EN FR
EN FR


Section: Software

Experimental platform

Participants : Laurent Amsaleg, Sébastien Campion [correspondent] , Patrick Gros, Pascale Sébillot.

Until 2005, we used various computers to store our data and to carry out our experiments. In 2005, we began some work to specify and set-up dedicated equipment to experiment on very large collections of data. During 2006 and 2007, we specified, bought and installed our first complete platform. It is organized around a very large storage capacity (155TB), and contains 4 acquisition devices (for Digital Terrestrial TV), 3 video servers, and 15 computing servers partially included in the local cluster architecture (IGRIDA).

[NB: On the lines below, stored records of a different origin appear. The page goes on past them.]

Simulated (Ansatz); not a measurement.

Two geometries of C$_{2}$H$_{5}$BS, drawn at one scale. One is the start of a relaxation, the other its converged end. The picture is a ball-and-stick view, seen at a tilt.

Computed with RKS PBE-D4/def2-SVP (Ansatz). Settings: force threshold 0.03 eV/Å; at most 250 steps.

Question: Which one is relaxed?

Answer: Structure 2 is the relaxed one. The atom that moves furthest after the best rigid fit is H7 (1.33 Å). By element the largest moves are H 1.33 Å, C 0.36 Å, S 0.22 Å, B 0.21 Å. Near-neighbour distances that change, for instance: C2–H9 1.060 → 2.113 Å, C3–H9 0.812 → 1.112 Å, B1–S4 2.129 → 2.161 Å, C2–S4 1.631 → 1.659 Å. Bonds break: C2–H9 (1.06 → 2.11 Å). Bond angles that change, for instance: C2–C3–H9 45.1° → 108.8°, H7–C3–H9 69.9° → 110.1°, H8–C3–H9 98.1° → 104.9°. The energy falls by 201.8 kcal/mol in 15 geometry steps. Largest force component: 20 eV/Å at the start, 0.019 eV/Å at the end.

In 2008, we build up a corpus of multimedia data. It consists in a continuous recording (6 months) of two TV channels and three radios. It also includes web pages related to these contents captured on broadcaster's website. This corpus is to be used for different studies like the treatment of news along the time and to provide sub-corpus like TV news within the Quaero project (see below). The manual annotation of all the TV programs is under progress. A dedicated website has been developed in 2009 to provide a user support. It contains useful information such as references of available and ready to use software on the cluster, list of corpus stored on the platform, pages for monitoring disk space consumption and cluster loading, tutorials for best practices and cookbooks for treatments of large datasets. In 2010, we have acquired a new large memory server with 144GB of RAM which is used for memory demanding tasks, in particular to improve the speed of building index or language model. The previous server dedicated to this kind of jobs (acquired in 2008) has been upgraded to 96GB of RAM.

This year, we extended our storage capacity to 215TB and expanded our computing resources with two new large memory servers with 256GB of RAM for each of them.

This platform is funded by a joint effort of Inria, INSA Rennes and University of Rennes 1.